Fire station facilities and personnel needs increasing
Discussions on Monday also concerned expanding Fire Station #3, adding a Fire Station #4, increasing staff and adding equipment for the Fire Department, as well as building a new animal shelter facility.
Copperas Cove Fire Chief Michael Neujahr spoke with council members and explained the need for expanding Station 3 and adding a fourth fire station.
Currently, the Copperas Cove Fire Department has 49 personnel, including Neujahr. Minimum daily staffing requires 13 personnel to include one Captain, two Lieutenants and 10 firefighters, split among the three fire stations, Neujahr said.

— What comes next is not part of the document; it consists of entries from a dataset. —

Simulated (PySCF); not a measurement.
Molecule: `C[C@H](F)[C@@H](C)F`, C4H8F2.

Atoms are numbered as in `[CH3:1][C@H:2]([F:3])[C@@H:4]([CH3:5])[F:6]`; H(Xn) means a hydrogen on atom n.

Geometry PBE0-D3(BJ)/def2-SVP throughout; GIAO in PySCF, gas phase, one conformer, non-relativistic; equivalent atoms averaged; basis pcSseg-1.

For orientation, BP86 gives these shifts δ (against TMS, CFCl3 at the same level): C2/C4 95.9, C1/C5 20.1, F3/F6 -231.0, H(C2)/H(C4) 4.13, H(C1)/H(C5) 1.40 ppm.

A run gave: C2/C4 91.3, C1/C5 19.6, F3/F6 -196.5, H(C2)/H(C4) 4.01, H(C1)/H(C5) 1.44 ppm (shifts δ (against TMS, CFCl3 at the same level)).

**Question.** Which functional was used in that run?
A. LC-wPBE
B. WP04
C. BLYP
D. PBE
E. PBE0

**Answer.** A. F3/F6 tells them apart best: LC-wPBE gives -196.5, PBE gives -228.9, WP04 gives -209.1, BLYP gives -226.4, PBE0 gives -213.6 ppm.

Fire Station 3, located by Ogletree Gap Park, has one fire engine, one ambulance and one brush truck and is staffed by two firefighters per shift.
There is a need to increase the number of personnel at Fire Station 3, according to Neujahr.
In 2017, there were 779 calls for service in Station 3’s district but 1,008 calls that Station 3’s ambulance responded to and 151 calls that Engine 3 responded to.
“Every time an ambulance is out on service for a call, that fire truck is out of service,” Neujahr said. “Conversely, every time that fire truck is out on a call, that ambulance is out of service.”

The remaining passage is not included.